I'm using VictoriaMetrics instead of Prometheus, am doing something wrong?
I have zabbix as well as node_exporter and Percona PMM for mysql servers because sometimes it is hard to configure prometheus stack for snmp when zabbix cover this case out of the box.
Prometheus itself is pretty simple, fairly robust, but doesn’t necessarily scale for long-term storage as well. Things like VictoriaMetrics, Mimir, and Thanos tend to be a bit more scalable for longer term storage of metrics.
For a few hundred gigs of metrics, I’ve been fine with Prometheus and some ZFS-send backups.
Just to expand upon some experiences with some of the listed software.
The architecture is quite different between Thanos and the others you've listed as unlike the others, Thanos queries fan out to remote Prometheus instances for hot data and then ship out data (typically older than 2 hours) via a sidecar to s3 storage.
As the routing of the query depends on setting Prometheus external labels, our developer queries would often fan out unnecessarily to multiple prometheus instances. This is because our developers often search for metrics via a service name or some service related label rather than use an external label which describes the location of the workload which is used by Thanos.
Upon identifying this, I migrated to Mimir and we saw immediate drops in query response times for developer queries which now don't have to wait for the slowest promethues instances before displaying the data.
We've also since adopted OpenTelemetry in our workloads and directly ingest otlp in to Mimir (Which VictoriaMetrics also support).
I wrote an extensive reply to this but unfortunately the HN servers restarted and lost it.
The TL;DR was that from where I stand, you’re doing nothing wrong.

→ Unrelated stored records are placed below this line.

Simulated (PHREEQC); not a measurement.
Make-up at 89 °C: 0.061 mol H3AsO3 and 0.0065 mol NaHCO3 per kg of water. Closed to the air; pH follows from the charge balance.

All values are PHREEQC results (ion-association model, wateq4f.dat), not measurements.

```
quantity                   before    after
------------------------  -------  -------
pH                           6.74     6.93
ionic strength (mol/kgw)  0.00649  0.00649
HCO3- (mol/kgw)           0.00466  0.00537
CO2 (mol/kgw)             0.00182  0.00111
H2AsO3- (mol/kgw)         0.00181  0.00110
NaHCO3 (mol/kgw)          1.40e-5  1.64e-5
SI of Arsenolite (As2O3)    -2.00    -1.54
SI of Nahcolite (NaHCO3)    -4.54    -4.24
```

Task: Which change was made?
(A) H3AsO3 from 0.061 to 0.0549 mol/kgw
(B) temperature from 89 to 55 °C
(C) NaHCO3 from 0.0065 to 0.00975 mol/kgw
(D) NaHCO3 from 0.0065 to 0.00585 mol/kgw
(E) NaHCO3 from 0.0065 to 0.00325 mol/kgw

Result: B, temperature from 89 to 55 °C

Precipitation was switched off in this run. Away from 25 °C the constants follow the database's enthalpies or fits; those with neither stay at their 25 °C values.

In a previous client we ran Prometheus for months, then Thanos, and eventually we implemented Victoria Metrics and everyone was happy. It became an order of magnitude cheaper due to using spinning rust for storage and still getting better performance. It was infinitely and very easily scalable, mostly automatically.
The “non-compliant” bits of the query language turned out to be fixes to the UX and other issues. Lots of new functions and features.
Support was always excellent.
I’m not affiliated with them in any way. Was always just a very happy freeloading user.
I have deployed lots of metrics systems, starting with cacti and moving through graphite, kairosdb (which used Cassandra under the hood), Prometheus, Thanos and now Mimir.
What I've realised is that they're all painful to scale 'really big'. One Prometheus server is easy. And you can scale vertically and go pretty big. But you need to think about redundancy, and you want to avoid ending up accidentally running 50 Prometheus instances, because that becomes a pain for the Grafana people. Unless you use an aggregating proxy like Promxy. But even then you have issues running aggregating functions across all of the instances. You need to think about expiring old data and possibly aggregating it down into into a smaller set so you can still look at certain charts over long periods. What's the Prometheus solution here? MOAR INSTANCES. And reads need to be performant or you'll have very angry engineers during the next SEV1, because their dashboards aren't loading. So you throw in an additional caching solution like Trickster (which rocks!) between Grafana and the metrics. Back in the Kairosdb days you had to know a fair bit about running Cassandra clusters, but these days it's all baked into Mimir.
I'm lucky enough to be working for a smaller company right now, so I don't have to spend a lot of time tending to the monitoring systems. I love that Mimir is basically Prometheus backed by S3, with all of the scalability and redundancy features built in (though you still have to configure them in large deployments). As long as you're small enough to run their monolithic mode you don't have to worry about individually scaling half a dozen separate components. The actual challenge is getting the $CLOUD side of it deployed, and then passing roles and buckets to the nasty helm charts while still making it easy to configure the ~10 things that you actually care about. Oh and the helm charts and underlying configs are still not rock solid yet, so upgrades can be hairy.
Ditto all of that for logging via Loki.
It's very possible that Mimir is no better than Victoria Metrics, but unless it burns me really badly I think I'll stick with it for now.
Well, they claim superior performance (which might be true), but the costs are high and include a small community, low quality APIs, best effort correctness/PromQL compatibility, and FUD marketing, so I decided to go with the de-facto standard without all of the issues above.
No costs if you're hosting everything. It does scale better and has better performance. Used it and have nothing bad to say about it. For the most part a drop-in replacement that just performs better. Didn't run into PromQL compatibility issues with off-the-shelf Grafana dashboards.
I am on mobile, so cannot really link GitHub for examples, but I'd recommend anyone considering using VM over Prometheus to take a cursory look into how similar things are implemented in both projects, and what shortcuts were made in the name of getting "better performance".
Performance-wise e.g. VictoriaMetrics' prometheus-benchmark only covered instant queries without look back for example the last time I checked.
Regarding FUD marketing: All Prometheus community channels (mailing lists, StackOverflow, Reddit, GitHub, etc.) are full of VM devs pushing VM, bashing everything from the ecosystem without mentioning any of the tradeoffs. I am also not aware of VictoriaMetrics giving back anything to the Prometheus ecosystem (can you maybe link some examples if I am wrong?) which is a very similar to Microsoft's embrace, extend, and extinguish strategy.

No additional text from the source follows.